One solution to this problem is to standardize the information and the format in which that information is stored within the *.mod files. This way, the essential information can be used to determine when compilations are actually required, and the nonessential information such as time stamps and programmer name can be ignored.

BTW, I have always thought that make was a terribly defined tool for its purpose. But for whatever reasons, that is the standard way these things were done. It is part of POSIX. So don’t mistake my advocacy for make as approval of its oddball conventions (e.g. tab characters, which you cannot distinguish from spaces onscreen).

1 Like

The CMake developers themselves don’t recommend globbing for sources, but it seems to be used quite a bit in the wild. CMake is a powerful tool, but I like the fpm and Cargo philosophy of having a build system that stays out of the way better. Globbing is a pragmatic solution to solving that when I’m stuck with CMake.

1 Like

C++ is in a similar situation now that C++20 introduced modules. I found the following talk very relevant also to the state of Fortran:

From the talk by Daniel Pfeifer I linked above, the GLOB flag is useful primarily in script mode (i.e. files ending in .cmake) for tasks that don’t involve build targets. You can interpret such files with cmake -P <script-file>. For example you could write a script to symlink a list of files (LIST_DIRECTORIES False) to a single directory or to copy a list of Fortran namelist files to the target install directory.

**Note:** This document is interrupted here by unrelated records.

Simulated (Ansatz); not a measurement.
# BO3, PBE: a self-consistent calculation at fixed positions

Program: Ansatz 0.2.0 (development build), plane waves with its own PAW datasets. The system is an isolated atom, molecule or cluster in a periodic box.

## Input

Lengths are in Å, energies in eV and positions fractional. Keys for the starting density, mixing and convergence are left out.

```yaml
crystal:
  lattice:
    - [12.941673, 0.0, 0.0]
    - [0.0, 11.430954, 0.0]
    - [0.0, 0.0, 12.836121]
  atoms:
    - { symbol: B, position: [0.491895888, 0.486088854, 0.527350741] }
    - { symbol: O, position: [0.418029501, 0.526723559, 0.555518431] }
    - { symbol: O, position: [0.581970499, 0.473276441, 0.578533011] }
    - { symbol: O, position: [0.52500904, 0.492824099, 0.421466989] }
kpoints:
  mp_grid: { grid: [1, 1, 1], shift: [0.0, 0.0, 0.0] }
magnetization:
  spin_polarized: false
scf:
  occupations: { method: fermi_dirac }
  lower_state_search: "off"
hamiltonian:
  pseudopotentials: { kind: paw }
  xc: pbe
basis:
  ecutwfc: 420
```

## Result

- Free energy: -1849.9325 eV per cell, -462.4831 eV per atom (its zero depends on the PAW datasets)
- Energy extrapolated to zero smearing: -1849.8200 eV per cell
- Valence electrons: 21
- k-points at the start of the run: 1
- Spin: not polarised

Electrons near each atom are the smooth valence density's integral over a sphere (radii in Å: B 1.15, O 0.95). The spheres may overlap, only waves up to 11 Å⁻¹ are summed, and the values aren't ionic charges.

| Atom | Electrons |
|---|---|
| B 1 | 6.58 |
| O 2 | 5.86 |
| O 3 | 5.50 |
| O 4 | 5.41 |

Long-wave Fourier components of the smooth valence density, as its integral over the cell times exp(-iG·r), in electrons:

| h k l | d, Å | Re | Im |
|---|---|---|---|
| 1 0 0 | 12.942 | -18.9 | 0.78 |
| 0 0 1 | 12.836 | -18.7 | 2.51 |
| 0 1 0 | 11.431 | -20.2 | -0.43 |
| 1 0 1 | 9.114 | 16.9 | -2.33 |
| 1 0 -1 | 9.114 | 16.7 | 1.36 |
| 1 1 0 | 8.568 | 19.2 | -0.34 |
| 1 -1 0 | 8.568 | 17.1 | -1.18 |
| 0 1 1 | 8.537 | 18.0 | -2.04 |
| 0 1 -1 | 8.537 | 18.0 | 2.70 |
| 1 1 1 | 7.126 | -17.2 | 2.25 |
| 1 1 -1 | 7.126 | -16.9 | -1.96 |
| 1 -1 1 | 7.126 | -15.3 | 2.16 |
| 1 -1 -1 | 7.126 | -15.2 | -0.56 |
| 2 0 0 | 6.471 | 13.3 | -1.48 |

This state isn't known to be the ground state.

I found a few threads on Stack Exchange which list some of the pros and cons of using GLOB for collecting source file lists:

One of the exceptions for using GLOB listed is

For setting up a CMakeLists.txt files for existing projects that don’t use CMake.
Its a fast way to get all the source referenced (once the build system’s running - replace globbing with explicit file-lists).

which is exactly what @artu72 is doing.

Another comment indicates GLOB as a potential vulnerability for a supply chain attack. A harmful actor could secretly add a file to the source directory which would later get installed as a shared library. A supply chain attack targeting a build system was used in the 2020 United States federal government data breach.

1 Like

Resuming, an explicite file listing or generation with external script is recommended instead of globbing in Cmake. Is it right? In this perspective, a old style Makefile is more useful from my point of view.

@artu72 Sorry, I somehow missed your latest question. To summarize the discussion @ivanpribec and I had, the CMake developers recommend not to use globbing for file listings however it is frequently used for this purpose in the wild because it makes the development process much smoother.

CMake is a very flexible and powerful tool, but very few decisions are made for you. You have to consider the pros and cons and make your own decision. This is in stark contrast to other build systems like fpm (Fortran) and Cargo (Rust) where standardization is prioritized instead of supporting every conceivable project layout. This talk - or perhaps rant - goes into some detail on the topic (some C++ knowledge might be beneficial to get anything out of it): CppCon 2017: Isabella Muerte “There Will Be Build Systems: I Configure Your Milkshake” - YouTube

1 Like